I love having you visit and comment and getting to know you here as well as at your blogs. I'll mark my hundredth follower with a celebration. A few ideas are brewing in my head. Do you have any that you'd like to share?

Wednesday, April 13, 2011

50 children's books

If you're like me, you'd run the other way when someone comes to you and says that everyone "should" read this and "should" do that. That was my initial reaction to the list
by The Independent, of 50 books every child should read. But my curiosity got the better of me and I checked it out. (Thanks, Kelly Fineman at Writing and Ruminating, for pointing out the link.)

The article is about a list of 50 books compiled by prominent British children's authors and librarians in response to the their Education Secretary's suggestion that every 11-year old child should read a book a week to improve literacy.

I have read only a few on the list and wonder about the inclusion of some others. But
rather than to comment on their list, I thought I would come up with my own. I hope you'll indulge me as I share the books that have a special place in my children's reading journeys.

Susan Cooper: The Magician's Boy
This was the perfect book, in terms of the magical
quality of the story, the whimsical illustrations, and the length, for my daughter when she first learned how to read and we've worn out You Read To Me I'll Read To You (how I miss those cuddling sessions spent with this series of sweet, funny books.) She felt accomplished having finished reading a book on her own.

E. B. White: Charlotte's Web
We read this together at about the same time as she read The Magician's Boy. We would each read a page. Once again, she felt a sense of achievement after finishing it, especially after I told her this was a famous book.

Tony Abbott: The Secrets of Droon series

These are the books I credit for bringing my daughter from being someone who can read to someone who reads fluently.

Roald Dahl: Matilda
She first read this in first grade and has continued to read it once a year.

J. K. Rowling: Harry Potter
Rick Riordan: Percy Jackson
These books brought her the type of engagement and enjoyment that we bookworms thrive on.

Cressida Cowell: How To Train Your Dragon series
My son liked the Magic Tree House series when he first began to read but lost interest after about three books. I looked for many different alternatives, fiction and non-fiction, that would capture his attention enough to move him from able-to-read to able-to-read-fluently-and-for-enjoyment. These were the ones that did the magic. I knew he was hooked when I heard him chuckling to himself while reading. You can imagine my happiness when he ran to my room just to share a particularly good passage with me. Ah, thank you, Cressida Cowell.

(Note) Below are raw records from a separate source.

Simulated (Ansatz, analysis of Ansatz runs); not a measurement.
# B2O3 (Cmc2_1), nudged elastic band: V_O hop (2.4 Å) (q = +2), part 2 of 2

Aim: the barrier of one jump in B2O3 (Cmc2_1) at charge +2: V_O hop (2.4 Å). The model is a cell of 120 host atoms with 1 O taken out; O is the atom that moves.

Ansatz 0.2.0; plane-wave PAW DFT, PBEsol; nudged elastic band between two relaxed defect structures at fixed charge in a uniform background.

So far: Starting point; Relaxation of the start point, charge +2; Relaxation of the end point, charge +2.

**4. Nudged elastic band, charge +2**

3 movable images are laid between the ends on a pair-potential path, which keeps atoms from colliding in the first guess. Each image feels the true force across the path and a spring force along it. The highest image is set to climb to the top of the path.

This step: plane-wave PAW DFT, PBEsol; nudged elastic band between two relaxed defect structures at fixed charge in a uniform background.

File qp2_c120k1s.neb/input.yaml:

Tony DiTerlizzi and Holly Black: Spiderwick Chronicles
At the library one day, I checked out all five books at one time, on a hunch. Sure enough, he finished the first book that night and the other four within the next few days. He devoured the Beyond Spiderwick books as well. When are you going to write more, Tony and Holly?

Bruce Coville: Jeremy Thatcher Dragon Hatcher
Like Spiderwick, this book combines magic and reality in a way that captured my son's imagination. (The entire Magic Shop series is fabulous.) The other reason he enjoyed this particular book is that he could relate to the character of Jeremy Thatcher.

Jeff Smith: The Bone series (graphic novels)
My son brought home a copy from the school library and
told me how funny they were. Again, the chuckling while reading. Priceless.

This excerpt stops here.